Individuals, teams and entire organizations adapt, grow, and prepare for future challenges. As a result, they have grown bigger minds for solving bigger problems. Serious change demands serious people.
The four most important skills needed by organizations — leading people, strategic planning, inspiring commitment and managing change — are among the weakest competencies for today’s leaders. Furthermore, the nature of effective leadership is changing. Flexibility, collaboration, crossing boundaries and collective leadership are new additions to the game.
Executives are who and what they are because they are high achievers. Still, some stagnate.
Carol Dweck, PhD, in her book “Mindset: The New Psychology of Success” discovered that our mindset creates our whole mental overview and determines whether we become optimistic or pessimistic.
With an open mindset, people are confident. They accept criticism as important feedback. They know their talents can be developed. This is the path of success.
With a closed mindset on the other hand, people believe success is based on their innate talents. This is the path to stagnation. These people want to be right and do not show interest in feedback.
Jim Collins, in his book “Good to Great: Why Some Companies Make the Leap and Others Don’t” writes, “The type of leader who takes companies to greatness are those who constantly ask questions and have the ability to control brutal answers.”
There is however a cure for closed mindset. It requires practice and vigilance, and willingness to be open to learning and changing.
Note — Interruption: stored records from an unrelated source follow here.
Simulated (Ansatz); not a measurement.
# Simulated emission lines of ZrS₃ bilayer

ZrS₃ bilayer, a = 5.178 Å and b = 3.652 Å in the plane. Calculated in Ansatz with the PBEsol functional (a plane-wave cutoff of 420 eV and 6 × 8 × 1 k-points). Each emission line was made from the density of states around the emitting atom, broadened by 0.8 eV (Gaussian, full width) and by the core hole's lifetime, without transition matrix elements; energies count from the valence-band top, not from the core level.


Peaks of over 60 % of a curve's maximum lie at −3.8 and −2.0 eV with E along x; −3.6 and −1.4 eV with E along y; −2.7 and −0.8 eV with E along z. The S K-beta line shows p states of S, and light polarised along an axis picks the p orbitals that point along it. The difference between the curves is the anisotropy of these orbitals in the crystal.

The following can be good practices:
- Ask for help as needed.
- Have a growth-oriented plan.
- Focus on little improvements overtime.
- Don’t be afraid to try.
- Remind yourself there are no failures, only lessons.
- Learn to bounce back.
- Give yourself time.
- Build on what you know.
- Have a learning approach.
One of the characteristics of becoming an Executive in high performance organizations is the lack of fear of failure — the willingness to step outside that comfort zone and try new things. The core of being an Executive is decision making. Executives have the final say in their area of the organization.
Executives must think vertically, horizontally and through time. They should pay attention along the way. They should recognize how everything interacts. They think long term, short term, and every term in between.
The culture of growth or open mindset comes from the top in every organization. Change can be tough, but it’s worth it!